Peace and Development Research
MSc, Postgraduate student
Sofie Hellberg is a PhD candidate in Peace and Development Research. She started her research education in 2007 and holds a Master degree in Political Science and a Bachelor degree in Human Ecology, both from Lund University.
During her years as a PhD candidate she has been a visiting scholar at the School of Development at the University of KwaZulu-Natal, South Africa and a visiting research fellow at the School of Environment and Development at The University of Manchester, UK.
Sofie’s areas of interest revolve around the politics of water, environmental and resource governance, (green) governmentality, biopolitics, power and agency, the nexuses between environment/development and security/development as well as research methodology.
The Ph.D Dissertation is on water and water service delivery in eThekwini Municipality, South Africa. The dissertation applies a biopolitics/governmentality perspective and its main focus is placed on how water and water access matter in terms of people’s lives. Based on narrative interviews with local water users on water and water management devices in eThekwini municipality it explores these questions in term of how water accessibility and water governance are part of constituting life and lifestyles and how power relations in water management shape subjectivities, interests and agency of the water users.
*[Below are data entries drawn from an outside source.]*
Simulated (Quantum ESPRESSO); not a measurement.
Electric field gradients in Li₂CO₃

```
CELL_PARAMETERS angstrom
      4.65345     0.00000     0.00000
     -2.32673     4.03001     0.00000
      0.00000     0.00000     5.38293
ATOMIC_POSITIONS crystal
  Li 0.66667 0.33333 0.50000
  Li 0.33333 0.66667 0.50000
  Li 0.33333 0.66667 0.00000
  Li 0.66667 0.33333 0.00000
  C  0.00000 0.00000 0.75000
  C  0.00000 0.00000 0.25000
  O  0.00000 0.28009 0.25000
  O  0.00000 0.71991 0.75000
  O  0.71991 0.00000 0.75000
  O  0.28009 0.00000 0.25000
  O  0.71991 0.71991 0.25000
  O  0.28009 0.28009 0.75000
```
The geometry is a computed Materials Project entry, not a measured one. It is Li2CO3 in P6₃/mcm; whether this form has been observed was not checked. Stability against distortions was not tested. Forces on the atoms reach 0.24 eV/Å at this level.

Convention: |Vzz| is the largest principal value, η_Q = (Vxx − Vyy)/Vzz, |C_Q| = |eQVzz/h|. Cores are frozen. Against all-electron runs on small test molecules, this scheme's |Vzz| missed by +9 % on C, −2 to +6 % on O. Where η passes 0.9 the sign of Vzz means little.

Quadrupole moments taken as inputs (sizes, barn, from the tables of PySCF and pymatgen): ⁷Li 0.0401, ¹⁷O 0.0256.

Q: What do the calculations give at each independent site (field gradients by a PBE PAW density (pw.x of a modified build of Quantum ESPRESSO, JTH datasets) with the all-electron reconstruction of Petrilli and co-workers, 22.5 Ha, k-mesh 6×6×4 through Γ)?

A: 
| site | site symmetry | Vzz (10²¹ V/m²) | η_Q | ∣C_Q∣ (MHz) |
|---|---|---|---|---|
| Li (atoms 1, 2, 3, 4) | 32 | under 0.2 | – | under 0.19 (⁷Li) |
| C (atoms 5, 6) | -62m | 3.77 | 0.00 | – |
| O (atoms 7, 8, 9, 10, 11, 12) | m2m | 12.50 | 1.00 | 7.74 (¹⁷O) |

Sofie Hellberg is also engaged in a methodology project, together with Maria Stern and Stina Hansson, which deals with how we methodologically can approach the agency of being governed. It deals with questions such as how we can understand and apply the concepts of agency of freedom from governmentality and biopolitics perspectives and how we can do so in methodologically rigorous ways.
Sofie teaches in the bachelor program in Global Studies and in courses in Global Development Studies, International Relations, Human ecology, African Studies as well as on Global Gender Issues. Her teaching is mainly focused on power theories, governmentality and biopolitics, environmental- resource- and water governance, the relationship between development and environment, environmental and resource governance in Africa and research methods.